The great hero of Catholic Emancipation and advocate of Irish home rule, Daniel O’Connell, drew inspiration from Bolívar. He raised money for the Irish Legion and sent his 14-year-old son, Morgan, to Venezuela to serve as an aide-de-camp to its commanding officer, the roguish County Wexford man John Devereux. Bolívar had already become known as the Liberator before O’Connell was honoured with that title in Ireland.
Irishmen fought on both sides during the wars of independence; so that, while many Irish volunteers were recruited by Bolívar in Irish and English cities or, for economic reasons, joined the patriot armies after emigrating to South American cities, there were also Irish officers serving in the royalist forces who believed they owed everything to the Spanish king, such as Diego O’Reilly, who committed suicide after being captured by the patriot forces in Peru. There were also those who changed sides, like John Mackenna of County Monaghan, a soldier in the Spanish army, who was appointed governor of Osorno by Ambrose O’Higgins in Chile before he joined the independence struggle alongside Ambrose’s son, Bernardo.
The Irish contribution to independence is recalled in Latin American public memory by the names of streets, towns and schools. There are four football teams in the Argentine league named after William Brown, the mariner from County Mayo who is credited with founding the country’s navy. The Pedro Campbell is a frigate in the Uruguayan navy named after the guerrilla-cum-gaucho from County Tipperary who helped win that country’s independence.

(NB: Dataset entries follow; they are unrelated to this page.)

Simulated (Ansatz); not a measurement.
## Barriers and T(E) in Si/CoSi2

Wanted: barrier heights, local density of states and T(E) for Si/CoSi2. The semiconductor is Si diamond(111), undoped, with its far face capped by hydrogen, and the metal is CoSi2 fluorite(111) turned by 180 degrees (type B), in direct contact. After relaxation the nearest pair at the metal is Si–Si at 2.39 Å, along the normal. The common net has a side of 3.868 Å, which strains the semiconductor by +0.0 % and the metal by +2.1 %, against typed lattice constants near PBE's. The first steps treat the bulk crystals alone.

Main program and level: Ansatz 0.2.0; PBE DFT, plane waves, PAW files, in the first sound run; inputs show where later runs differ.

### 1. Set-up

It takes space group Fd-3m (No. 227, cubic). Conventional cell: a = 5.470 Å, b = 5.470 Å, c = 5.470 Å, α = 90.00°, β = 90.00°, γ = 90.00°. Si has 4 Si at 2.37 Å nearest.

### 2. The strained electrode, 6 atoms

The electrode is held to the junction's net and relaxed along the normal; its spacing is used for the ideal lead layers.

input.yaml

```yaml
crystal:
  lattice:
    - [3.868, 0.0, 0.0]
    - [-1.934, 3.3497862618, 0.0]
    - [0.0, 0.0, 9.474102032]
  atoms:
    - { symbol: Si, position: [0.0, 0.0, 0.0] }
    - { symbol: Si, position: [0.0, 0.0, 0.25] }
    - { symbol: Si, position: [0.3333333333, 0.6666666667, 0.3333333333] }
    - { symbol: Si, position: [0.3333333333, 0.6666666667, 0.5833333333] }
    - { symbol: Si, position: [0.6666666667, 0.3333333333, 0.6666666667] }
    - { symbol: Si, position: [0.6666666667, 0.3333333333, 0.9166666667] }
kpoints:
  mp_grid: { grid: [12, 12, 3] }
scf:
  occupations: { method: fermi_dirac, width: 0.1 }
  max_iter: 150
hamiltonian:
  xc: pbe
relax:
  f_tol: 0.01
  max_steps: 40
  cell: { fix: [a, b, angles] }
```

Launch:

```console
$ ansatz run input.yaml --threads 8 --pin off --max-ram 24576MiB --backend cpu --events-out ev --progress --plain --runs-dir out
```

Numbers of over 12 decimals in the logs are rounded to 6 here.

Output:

The role played in the achievement of South American independence by a coterie of Irishmen working for the British government is less well known. In the eighteenth century, Britain was desperate for a share of Spain’s colonial markets. The two countries were at each other’s throats throughout the period over the Atlantic trade; yet, just at the moment when the first calls for independence were heard on the streets of Buenos Aires, Caracas and Quito, Britain and Spain ceased hostilities and became allies against a common foe, Napoleon Bonaparte. The British now found themselves in the position of having to remain openly neutral regarding independence for the colonies, so as to placate their Spanish allies, while secretly negotiating with the revolutionary juntas that were forming throughout the South American continent. A couple of Anglo-Irish politicians, George Canning and Lord Castlereagh, were central to the formulation of British policy in South America, while the Anglo-Irish diplomat Lord Strangford played a crucial role in implementing it. They were aided in their efforts by an Irish-born Buenos Aires merchant, Thomas O’Gorman, and a colourful French-born Irish spy, James Florence Bourke.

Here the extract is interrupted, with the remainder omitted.